Open bmix opened 3 years ago

bmix commented 3 years ago

The original 1.4 distribution contained some example apps, that could be used from the command line. The author stated:

Sample Apps

The jar file contains sample main() entry points:

nu.validator.htmlparser.tools.XSLT4HTML5 nu.validator.htmlparser.tools.XSLT4HTML5XOM nu.validator.htmlparser.tools.HTML2XML nu.validator.htmlparser.tools.XML2HTML nu.validator.htmlparser.tools.XML2XML nu.validator.htmlparser.tools.HTML2HTML The first two are sample apps that demo the use of XSLT with HTML5. The first one can use SAX or DOM and requires the Xalan serializer. The second one uses XOM. Running without parameters dumps usage help.

java -cp htmlparser-1.4.jar nu.validator.htmlparser.tools.XSLT4HTML5 --template=sort-ul.xsl --input-html=test.html --output-html=out.html --mode=dom

HTML2XML converts HTML5 to XML 1.0 plus Namespaces. With no arguments, it reads from stdio and writes to stdout. With one parameter, it reads the named file and writes to stdout. With two parameters, the first is the input file name and the second is the output file name.

XML2HTML, HTML2HTML and XML2XML work analogously. The *2HTML versions produce bad output if the document tree is not serializable as HTML5. It is up to the user the make sure that it is.

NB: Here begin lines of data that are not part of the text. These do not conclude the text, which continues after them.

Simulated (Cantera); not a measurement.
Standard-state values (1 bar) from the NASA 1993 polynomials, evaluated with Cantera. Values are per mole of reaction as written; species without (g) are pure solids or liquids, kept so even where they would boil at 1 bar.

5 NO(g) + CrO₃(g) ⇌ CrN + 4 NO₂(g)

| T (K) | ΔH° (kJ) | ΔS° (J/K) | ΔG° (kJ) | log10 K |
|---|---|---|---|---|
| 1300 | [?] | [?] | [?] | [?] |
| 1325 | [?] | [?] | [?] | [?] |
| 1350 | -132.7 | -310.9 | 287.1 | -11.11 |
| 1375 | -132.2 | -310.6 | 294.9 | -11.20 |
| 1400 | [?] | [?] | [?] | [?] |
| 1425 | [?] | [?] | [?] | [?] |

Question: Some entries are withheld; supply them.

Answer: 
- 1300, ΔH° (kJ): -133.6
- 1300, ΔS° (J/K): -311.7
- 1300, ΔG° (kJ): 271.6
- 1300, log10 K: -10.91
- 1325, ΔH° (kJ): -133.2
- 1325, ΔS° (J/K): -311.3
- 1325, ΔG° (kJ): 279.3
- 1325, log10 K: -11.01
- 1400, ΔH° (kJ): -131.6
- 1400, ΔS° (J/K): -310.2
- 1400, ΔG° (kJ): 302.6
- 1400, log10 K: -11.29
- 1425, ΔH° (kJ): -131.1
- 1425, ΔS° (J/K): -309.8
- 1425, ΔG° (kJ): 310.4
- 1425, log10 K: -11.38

The sourcecode is in test-src/nu/validator/htmlparser/tools/ but none of the releases I found on Maven Central has the classes built in. I do have an older JAR, which is also named htmlparser-1.4.jar on disk, from years ago, that had these classes and thus is usable from the CLI.

May I kindly ask you, to bring these back, so one can convert HTML into XHTML simply from the command line? Thank you!

dhouck commented 1 year ago

As far as I can tell, there is no currently-existing tool that does what HTML2XML does, and the obvious ways of writing one (eg. Python BeautifulSoup, HTML Tidy) donʼt actually work right especially around namespaces.

The version here also isnʼt ideal (Iʼm planning to submit another PR about that in a few minutes) but it would be better than everything else I could find, ie. nothing.